Re: Hash Joins and Memory Requirements [message #389800 is a reply to message #389696] Tue, 03 March 2009 11:05 Go to previous messageGo to next message
scottwmackey
Messages: 515
Registered: March 2005
Senior Member
The numbers I posted are with the date ranges. Without the date ranges and depending upon the retention scheme we implement, the query could have 45 to 60 billion records, maybe more. For every record in exp_item, we are getting between 24 to 96 records each day.
Re: Hash Joins and Memory Requirements [message #389857 is a reply to message #389589] Tue, 03 March 2009 16:45 Go to previous messageGo to next message
coleing
Messages: 213
Registered: February 2008
Senior Member
1 billion rows is a lot of rows to hash join in a single query.

Your dba would need a large temp area to spill this into.

Alexzeng has the right idea for this kind of size of query.
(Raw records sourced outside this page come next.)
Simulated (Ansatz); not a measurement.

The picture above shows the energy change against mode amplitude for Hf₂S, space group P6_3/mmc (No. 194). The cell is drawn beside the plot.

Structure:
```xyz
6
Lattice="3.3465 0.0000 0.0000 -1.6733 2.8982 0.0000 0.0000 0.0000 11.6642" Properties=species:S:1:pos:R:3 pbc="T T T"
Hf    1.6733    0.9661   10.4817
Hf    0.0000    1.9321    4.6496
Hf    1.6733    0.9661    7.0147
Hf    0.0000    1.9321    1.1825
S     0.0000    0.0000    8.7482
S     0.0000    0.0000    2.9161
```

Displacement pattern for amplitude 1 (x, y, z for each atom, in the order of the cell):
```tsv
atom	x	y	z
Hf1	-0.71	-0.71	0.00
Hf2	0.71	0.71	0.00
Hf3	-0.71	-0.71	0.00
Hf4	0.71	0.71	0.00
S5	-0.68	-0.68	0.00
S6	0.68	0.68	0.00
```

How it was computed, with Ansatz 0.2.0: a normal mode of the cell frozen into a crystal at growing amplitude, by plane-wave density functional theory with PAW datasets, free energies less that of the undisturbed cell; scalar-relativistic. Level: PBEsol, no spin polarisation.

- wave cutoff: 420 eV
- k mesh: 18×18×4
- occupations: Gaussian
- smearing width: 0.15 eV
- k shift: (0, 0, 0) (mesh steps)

manageable chunks is the key.

The last thing you need is for the query to fail at the last moment becuase it ran out of space after 30 hours of processing or something.

use additional speed techniques like parallel query (if you can resource permitting), nologging on the ddl objects, and append hints for inserts.

if you can use paralle query, then you can also use parallel dml. partition your target tables so you have portions of the data spread across as many different disk groups as you can. this will give you a faster write speed.


Re: Hash Joins and Memory Requirements [message #389871 is a reply to message #389857] Tue, 03 March 2009 20:04 Go to previous messageGo to next message
rleishman
Messages: 3728
Registered: October 2005
Location: Melbourne, Australia
Senior Member
A hash join creates a hash table from the smaller row source and probes it row by row with the larger source, returning rows to the next step of the plan (the next step may itself be a hash join).

If you have enough memory to hash N-1 of the row-sources in your join, hash join is awesome because the possibly monolithic Nth table does not need to be stored in memory.

That is not the case here.

When any of the <N row sources are too large to fit into memory, they are internally partitioned and all but one partition are written to TEMP segments. The performance profile is kind of bi-linear: run-time increases proportionally with volume up to a certain threshold (dictated by memory) then it increases at a faster rate beyond the threshold.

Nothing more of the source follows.